As one would expect with a game with a significant learning curve, DCS A-10C Warthog comes packaged with training missions. In a great step forward from DCS: Black Shark, DCS A-10C Warthog offers interactive training missions with professional voice-overs and cockpit control highlights to help fledgling pilots learn their way around the single seat fighter. The missions cover “just” introductory material, but if you complete each of them, you’ll be able to takeoff, execute simple attacks, land, and will have the basic foundation of knowledge to continue learning more advanced techniques.
In addition to the all the effort spent on the training missions, the tooltips in DCS A-10C Warthog are context sensitive and quite helpful. Not sure what a button or switch does? Leave your mouse over it and, more often than not, a detailed explanation will pop up. Even the buttons on the MFCD have a specific tooltip for each one, depending on what’s going on the MFCD page at that point in time. Really impressive, especially if you think about the effort that went into making these tooltips.
DCS: A-10C Warthog – Training
The included training missions won’t prepare a pilot to be fully operational, however. Even the most talented and experienced combat flight simulation pilots will experience a learning curve with the new Hog so don’t be discouraged if it takes you a few missions to get the hang of what might seem like basic skills.
Still looking for more information? Check out SimHQ’s Warthog Reference subsite here for links, documents, and helpful articles on how to fly and fight in the A-10 Warthog.
Figuring out which switch does what is hard enough to do when you’re not hurtling 200+ knots toward a bunch of bad guys. Pressing the pause key helps collect your thoughts, but you still have a bunch of switching to do. Eagle Dynamics has introduced the “Active Pause” feature that freezes your aircraft’s position in space, letting you take your sweet time to get all your buttons in a row. The downside is that only your plane gets frozen. The enemy that you’re trying to target is free to move — or shoot at you! — while you’re heads down in the cockpit.
Single Player Missions
Just as in the previous DCS installment, players can chose to be thrown automatically into a canned combat scenario and run in, guns blazing. Instead of a single scenario, however, DCS: A-10C Warthog offers five different scenarios of three different difficulty levels. Each mission is very similar to the others starting you off in the air loaded with a good variety of weapons. Targets start out easy (unarmed stationary supply trucks) and escalate up in difficulty, including an AAA-defended bridge and beyond. A pleasant and easy to understand voice walks you through each target set, giving you an on-the-fly heads up of what to expect next. The repeatability of the missions makes them a great resource for combat practice outside the training missions.
Create Fast Mission
The Create Fast Mission menu item links to the Mission Generator feature, an unexpected and quite welcome surprise that puts you smack dab in the middle of a randomly generated battle scenario.

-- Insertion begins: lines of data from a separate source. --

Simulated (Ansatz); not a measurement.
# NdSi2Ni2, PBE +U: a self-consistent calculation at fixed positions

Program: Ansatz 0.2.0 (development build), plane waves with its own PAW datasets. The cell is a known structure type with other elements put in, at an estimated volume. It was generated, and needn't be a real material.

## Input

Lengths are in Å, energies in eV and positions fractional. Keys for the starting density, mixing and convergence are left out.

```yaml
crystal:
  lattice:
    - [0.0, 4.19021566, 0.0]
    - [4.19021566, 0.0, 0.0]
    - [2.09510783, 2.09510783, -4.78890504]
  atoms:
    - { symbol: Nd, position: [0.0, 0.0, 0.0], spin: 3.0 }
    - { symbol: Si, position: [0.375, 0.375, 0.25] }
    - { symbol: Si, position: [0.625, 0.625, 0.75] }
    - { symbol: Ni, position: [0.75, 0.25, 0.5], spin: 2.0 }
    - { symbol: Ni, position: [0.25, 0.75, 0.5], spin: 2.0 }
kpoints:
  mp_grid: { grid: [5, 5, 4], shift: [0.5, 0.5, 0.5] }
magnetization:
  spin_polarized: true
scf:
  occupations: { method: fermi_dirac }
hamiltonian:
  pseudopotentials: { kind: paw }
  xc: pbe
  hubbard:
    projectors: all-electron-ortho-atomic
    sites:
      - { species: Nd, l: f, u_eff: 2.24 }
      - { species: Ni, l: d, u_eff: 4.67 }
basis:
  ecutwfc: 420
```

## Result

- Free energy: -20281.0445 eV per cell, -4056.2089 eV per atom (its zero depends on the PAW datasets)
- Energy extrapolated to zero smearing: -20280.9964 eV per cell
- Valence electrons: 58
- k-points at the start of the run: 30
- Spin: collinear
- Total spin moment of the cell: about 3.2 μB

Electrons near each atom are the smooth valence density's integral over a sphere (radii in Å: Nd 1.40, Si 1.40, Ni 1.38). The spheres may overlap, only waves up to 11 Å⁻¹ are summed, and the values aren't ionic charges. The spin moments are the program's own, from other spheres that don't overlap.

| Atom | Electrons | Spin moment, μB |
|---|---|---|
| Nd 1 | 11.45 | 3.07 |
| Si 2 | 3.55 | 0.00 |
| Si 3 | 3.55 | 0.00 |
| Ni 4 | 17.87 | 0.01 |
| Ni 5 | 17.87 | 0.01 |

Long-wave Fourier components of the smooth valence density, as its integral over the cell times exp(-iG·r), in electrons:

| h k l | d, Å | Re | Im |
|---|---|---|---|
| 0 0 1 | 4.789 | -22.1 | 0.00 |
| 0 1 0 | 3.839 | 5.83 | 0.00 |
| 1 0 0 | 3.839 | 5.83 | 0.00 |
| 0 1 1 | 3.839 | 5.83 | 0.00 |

Although Eagle Dynamics never hid the fact they were including this handy dandy item in the DCS: A-10C Warthog package, the usefulness and agility of the Mission Generator is mind-blowing. The simple-to-use interface makes it easy — and fast! — to create a customized battlefield scenario complete with attack aircraft, fighters, attack vehicles, and even JTACs to help guide you through the mess. All it takes is a couple of clicks of the mouse and you’re flying in a unique combat scenario.
Even the best designed mission files can become predictable after a few plays (AAA over that hill, MANPADs in that village over there, yawn, etc.) but the Mission Generator cooks up a fresh war each and every time. This hidden gem will help novices hop into new and exciting ground battles without having to monkey around with the Mission Editor while advanced pilots can tune the generator’s features to create a battlefield experience suited to their tastes.
Just as in DCS: Black Shark, there are several campaign mission series included in the delivered package: Devil’s Cross, Georgian Hammer, and The Shore. The missions are well designed (read the briefings!) and fun and challenging to fly, but campaigns are still single missions that are somehow linked to each other. DCS: A-10C Warthog includes a complex new campaign builder where a mission designer can link missions in phases based on player performance (a little more on this later), but, like many Falcon 4.0 fans, I still pine for the days of a battlefield-wide campaign where each sortie takes place in the same dynamic world. That said, having experienced the campaigns, I tip my hat to the mission designers for coming up with detailed and outright fun missions that follow a believable storyline.
DCS: A-10C Warthog – Campaign
DCS: A-10C Warthog includes a campaign builder tool that enables mission builders to string together related missions to help tell a cohesive story. Builders assign point values to certain objectives in their mission. Once a player has completed a mission, the next mission is determined by their score in the previous mission. Missions can flow back and forth in the story line depending on the players performance and adept builders can create very interesting mission sequences.
Any mission is automatically recorded as a track file (.trk) that can be saved for later playback. You can share the file with friends to flaunt your mad tank-busting skills. Playback is similar to previous Eagle products: starts at beginning of the mission and only plays forward, although you can use the time compression shortcuts to speed it up. I’ve experienced some instability in some of my longer more complicated tracks (playback action is different than when I recorded it), but in general the playback function works just like on DCS: Black Shark and Flaming Cliffs 2.
As one would expect, multiplayer on DCS: A-10C Warthog is the ultimate experience. In one mission there were three of us tag-teaming groups of BTRs, BDRMs, and T-72s all while dodging SA-11s and streams of bullets from angry ZSU-23-4s. Like most air combat flight sims, a third party voice communication system, like TeamSpeak or Ventrillio is required to have decent tactical conversations as the text chat feature simply doesn’t cut it during the intense heat of close combat. Voice comms also gives you the chance to try out all the new brevity codes you will be learning: “Mudspike, 3’oclock!”, “One is rolling off hot”, “Rifle!”, “Three is Winchester”.
A big disappointment in the multiplayer experience was that the datalink functionality was not all there. Although online players can see each other’s position on the Tactical Awareness Display (TAD) after setting ownership and group ID’s correctly, they are still unable to broadcast sensor points of interest (SPIs) or send specific datalink messages to each other. This significant component of multiplayer play will be sorely missed and you can bet there will be a bunch of folks reading the Eagle Dynamics forums closely to see how soon this critical function will be fixed in a patch.